DALLAS - With the purchase of Baring Advisors by the former Prentiss Properties Realty Advisors Inc., the theory that bigger is again better in the pension real estate industry is becoming a reality.
The new firm, which has 50 clients and $1.2 billion under management, will be known as Acacia Realty Advisors, and will be based in Dallas, said Gary Schwandt, managing director. Acacia - for an undisclosed sum - acquired the $395 million domestic real estate advisory business of New York-based Baring Advisors, which was a subsidiary of Barings PLC, London.
The $80 billion California Public Employees' Retirement System, Sacramento, is one of three clients Acacia gains as a result of the acquisition. Telephone calls to the pension fund were not returned.
The new entity will be majority owned by its management, according to Mr. Schwandt. Four partners, including developer Michael Prentiss, owned Prentiss Properties Realty Advisors.
Twelve Baring employees will join the new firm - three from acquisitions, four from asset management and five support staff, Mr. Schwandt said. They will be based in New York. Richard Reeves, former chief investment officer with Baring, will be on Acacia's investment committee, said Mr. Schwandt.
Acacia also plans to hire a researcher. Jacques Gordon, former director of research with Baring, left the firm in the summer to join LaSalle Advisors.
"We were hoping we were going to get him," said Mr. Schwandt, noting acquisition discussions began before Mr. Gordon's departure.
"We've doubled the number of professionals, but only added one-third to our asset base, so we have a strong people-to-asset ratio," said Mr. Schwandt.
According to Mr. Schwandt, Baring approached four to five other real estate managers to discuss the sale of its domestic advisory business.
"They came to us as a result of our affiliate Prentiss Properties Ltd., which manages a property for them," he said.
Among the suitors for Baring was Koll Investment Management of Newport Beach, Calif., confirmed Robert Feren, chief investment officer.
While Barings' motivations for seeking the sale are unknown - Richard Saunders, who oversaw the firm was unavailable - insight can be gleaned from Mr. Reeves' comments about the capabilities of the new firm.
Consolidation in the investment management business and in the real estate money management business in particular is making it difficult for smaller firms to compete, according to Mr. Reeves.
"We are seeing a lot of the pension funds wanting to do business with bigger firms that offer more services on a larger geographical scale," said Mr. Reeves. "The threshold for assets under management is increasing," said Mr. Reeves, noting one way to acquire more assets is to buy other companies.
"Clients felt more comfortable with that (size)," he said. "Now we become part of such an organization."
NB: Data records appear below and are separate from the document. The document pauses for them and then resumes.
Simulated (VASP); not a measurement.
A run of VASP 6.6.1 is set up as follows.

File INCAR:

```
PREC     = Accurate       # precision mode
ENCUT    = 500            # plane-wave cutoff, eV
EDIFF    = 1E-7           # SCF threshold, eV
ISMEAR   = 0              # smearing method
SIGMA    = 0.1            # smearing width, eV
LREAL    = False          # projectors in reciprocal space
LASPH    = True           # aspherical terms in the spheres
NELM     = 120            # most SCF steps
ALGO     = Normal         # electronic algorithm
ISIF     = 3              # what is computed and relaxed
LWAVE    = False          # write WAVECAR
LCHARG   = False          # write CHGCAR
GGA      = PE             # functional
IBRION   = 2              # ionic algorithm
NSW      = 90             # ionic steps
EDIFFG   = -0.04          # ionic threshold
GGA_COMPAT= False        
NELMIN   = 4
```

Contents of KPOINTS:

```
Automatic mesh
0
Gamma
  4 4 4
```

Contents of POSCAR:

According to Nori Gerardo, a real estate consultant in the Portland, Ore., office of Pension Consulting Alliance, bigger is not necessarily better for the client, but it's a matter of survival for the adviser.
"The cost of doing business in real estate has increased dramatically in the last couple of years," said Ms. Gerardo. "There has been downward pressure on fees.
"Asset values have declined, so revenues have declined because most firms are paid on a percentage of assets under management," she said. "Their marginal cost of doing business has increased, and they need more assets under management to break even.
"In the mid-1980s, the general rule of thumb was you needed ($500 million) under management to be profitable," Ms. Gerardo said. "That number has doubled."
Buttressing the theory that bigger is better are the numerous mergers and acquisitions that have occurred in the pension real estate industry this year.
To name a few: O'Connor Group, New York, acquired the asset management business of Eastdil Realty Inc., a New York real estate investment bank; MacFarlane Realty Advisors, formerly of Sacramento, Calif., bought Mellon/McMahan Real Estate Advisors; and LaSalle Partners Ltd., Chicago, is in merger discussions with Alex. Brown Kleinwort Benson, Baltimore.
The new arrangement enhances Acacia's ability to grow the business because the former Barings unit brings an East Coast presence and a retail expertise, said Mr. Reeves.
The former Prentiss unit brings an expertise in industrial and distressed properties, according to Mr. Schwandt.
"Our current direction is industrial office and retail in select markets," said Mr. Schwandt. "In addition, because of our expertise on behalf of the Resolution Trust Corp. in the distressed asset business, we are going to offer our clients select opportunities to acquire distressed assets."
The decision to change the firm's name to Acacia was due to confusion in the marketplace between the investment management unit and its property management affiliate, Prentiss Properties Ltd., said Mr. Schwandt. The companies no longer share a common ownership, he said.
"They will continue to be the preferred provider of property management services but only at market rates and terms," said Mr. Schwandt.